“Ironbark” by Jay Carmichael— Masculinity and Alienation

Carmichael, Jay.. “Ironbark”, Scribe US, 2019.

Masculinity and Alienation

Amos Lassen


Markus Bello’s life is on hold. He lives in a small country town in Australia and has lost his best friend, Grayson. Living in a small country town, mourning the death of his best friend, Grayson .He feels alone, isolated and adrift Markus must try to face his grief, and come to terms with what is left. In “Ironbark”, Jay Carmichael has written a beautiful coming of age novel with as well as the importance of place as a catalyst for the shaping of personal identity. We also see what society feels is necessary for one to be a man. Written in gorgeous and elegant prose,

Carmichael takes us into the mind of Markus. We have had many coming of age but this is a new of looking at it with all of its wonder, ugliness, tenderness, and cruelty. Markus must find peace in a place where he feels he does not belong. He feels that he is unable to understand or express love and attraction and holds on to his desire to have kissed his best friend but now is hoping to end his loneliness. Markus is filled with longing, awkwardness and a passion for things he will eventually grow out of.
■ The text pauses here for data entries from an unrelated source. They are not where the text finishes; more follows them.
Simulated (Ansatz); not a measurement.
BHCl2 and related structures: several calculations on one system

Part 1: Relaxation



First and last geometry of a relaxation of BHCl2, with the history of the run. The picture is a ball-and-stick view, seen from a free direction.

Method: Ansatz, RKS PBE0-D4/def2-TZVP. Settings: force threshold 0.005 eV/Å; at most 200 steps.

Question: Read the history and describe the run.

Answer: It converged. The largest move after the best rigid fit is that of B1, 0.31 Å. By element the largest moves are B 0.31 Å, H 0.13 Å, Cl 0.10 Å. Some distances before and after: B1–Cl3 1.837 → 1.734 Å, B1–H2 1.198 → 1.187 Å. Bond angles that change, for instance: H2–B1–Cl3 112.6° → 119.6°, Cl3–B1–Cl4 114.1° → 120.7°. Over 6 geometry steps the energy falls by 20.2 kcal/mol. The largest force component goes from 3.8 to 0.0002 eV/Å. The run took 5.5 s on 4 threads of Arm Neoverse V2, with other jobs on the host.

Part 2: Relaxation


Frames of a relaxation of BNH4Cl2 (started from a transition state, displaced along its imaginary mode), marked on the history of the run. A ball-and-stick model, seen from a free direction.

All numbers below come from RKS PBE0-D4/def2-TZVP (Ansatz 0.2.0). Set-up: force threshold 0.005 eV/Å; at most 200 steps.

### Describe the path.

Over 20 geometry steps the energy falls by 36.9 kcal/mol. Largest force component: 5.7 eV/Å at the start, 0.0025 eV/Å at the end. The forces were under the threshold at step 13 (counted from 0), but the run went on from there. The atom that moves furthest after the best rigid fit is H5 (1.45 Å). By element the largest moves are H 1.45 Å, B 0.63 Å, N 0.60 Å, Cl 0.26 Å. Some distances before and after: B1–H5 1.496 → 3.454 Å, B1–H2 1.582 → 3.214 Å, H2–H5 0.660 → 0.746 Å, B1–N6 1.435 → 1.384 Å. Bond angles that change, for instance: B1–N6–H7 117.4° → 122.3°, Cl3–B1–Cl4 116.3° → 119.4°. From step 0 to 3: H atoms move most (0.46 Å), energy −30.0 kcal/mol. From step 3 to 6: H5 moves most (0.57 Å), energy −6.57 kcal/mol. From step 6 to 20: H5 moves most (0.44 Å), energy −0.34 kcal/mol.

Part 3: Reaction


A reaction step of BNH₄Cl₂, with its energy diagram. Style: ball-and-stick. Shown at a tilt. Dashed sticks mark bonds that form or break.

 His true grief comes from never having been able to tell Grayson how he felt about him and neither can he tell anyone else because of the high expectations of those around him and the fact that someone’s sexual uncertainty well not be welcomed.  The book is divided into four sections and the story moves from the present back to the past beginning with the events of Markus’s life from two weeks after his friend’s death. We become very aware of the prevalent attitudes in a small town, and the problems encountered by the town’s youth: “boredom, angst, anger, pressure to conform and, in this case, the concealment of true feeling, an unrequited love.”